Home | About | Sematext search-lucene.com search-hadoop.com
 Search Hadoop and all its subprojects:

Switch to Threaded View
HBase, mail # user - M/R scan problem


Copy link to this message
-
Re: M/R scan problem
Lior Schachter 2011-07-04, 14:37
1. yes - I configure my job using this line:
TableMapReduceUtil.initTableMapperJob(HBaseConsts.URLS_TABLE_NAME, scan,
ScanMapper.class, Text.class, MapWritable.class, job)

which internally uses TableInputFormat.class

2. One split per region ? What do you mean ? How do I do that ?

3. hbase version 0.90.2

4. no exceptions. the logs are very clean.
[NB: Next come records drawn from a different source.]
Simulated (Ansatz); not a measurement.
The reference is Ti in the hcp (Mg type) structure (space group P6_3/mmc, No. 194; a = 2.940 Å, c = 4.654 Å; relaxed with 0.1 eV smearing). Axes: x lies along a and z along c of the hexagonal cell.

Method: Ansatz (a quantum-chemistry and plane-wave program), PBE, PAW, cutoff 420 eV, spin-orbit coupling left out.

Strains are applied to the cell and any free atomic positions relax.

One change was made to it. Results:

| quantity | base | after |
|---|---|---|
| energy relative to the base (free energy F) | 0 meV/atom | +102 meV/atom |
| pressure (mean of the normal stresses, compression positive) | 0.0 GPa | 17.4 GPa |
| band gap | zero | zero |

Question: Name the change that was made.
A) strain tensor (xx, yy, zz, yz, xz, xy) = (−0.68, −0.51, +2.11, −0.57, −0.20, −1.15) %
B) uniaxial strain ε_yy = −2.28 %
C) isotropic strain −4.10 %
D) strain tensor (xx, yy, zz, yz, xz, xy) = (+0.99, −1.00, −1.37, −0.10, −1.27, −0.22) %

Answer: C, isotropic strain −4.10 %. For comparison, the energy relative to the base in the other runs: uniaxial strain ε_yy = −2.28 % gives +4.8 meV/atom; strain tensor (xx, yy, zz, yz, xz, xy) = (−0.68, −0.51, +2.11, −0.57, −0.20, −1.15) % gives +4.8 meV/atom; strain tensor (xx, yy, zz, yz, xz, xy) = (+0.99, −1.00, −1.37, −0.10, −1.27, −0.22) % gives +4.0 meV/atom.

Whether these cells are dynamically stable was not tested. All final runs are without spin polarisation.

On Mon, Jul 4, 2011 at 5:22 PM, Ted Yu <[EMAIL PROTECTED]> wrote:

> Do you use TableInputFormat ?
> To scan large number of rows, it would be better to produce one Split per
> region.
>
> What HBase version do you use ?
> Do you find any exception in master / region server logs around the moment
> of timeout ?
>
> Cheers
>
> On Mon, Jul 4, 2011 at 4:48 AM, Lior Schachter <[EMAIL PROTECTED]>
> wrote:
>
> > Hi all,
> > I'm running a scan using the M/R framework.
> > My table contains hundreds of millions of rows and I'm scanning using
> > start/stop key about 50 million rows.
> >
> > The problem is that some map tasks get stuck and the task manager kills
> > these maps after 600 seconds. When retrying the task everything works
> fine
> > (sometimes).
> >
> > To verify that the problem is in hbase (and not in the map code) I
> removed
> > all the code from my map function, so it looks like this:
> > public void map(ImmutableBytesWritable key, Result value, Context
> context)
> > throws IOException, InterruptedException {
> > }
> >
> > Also, when the map got stuck on a region, I tried to scan this region
> > (using
> > simple scan from a Java main) and it worked fine.
> >
> > Any ideas ?
> >
> > Thanks,
> > Lior
> >
>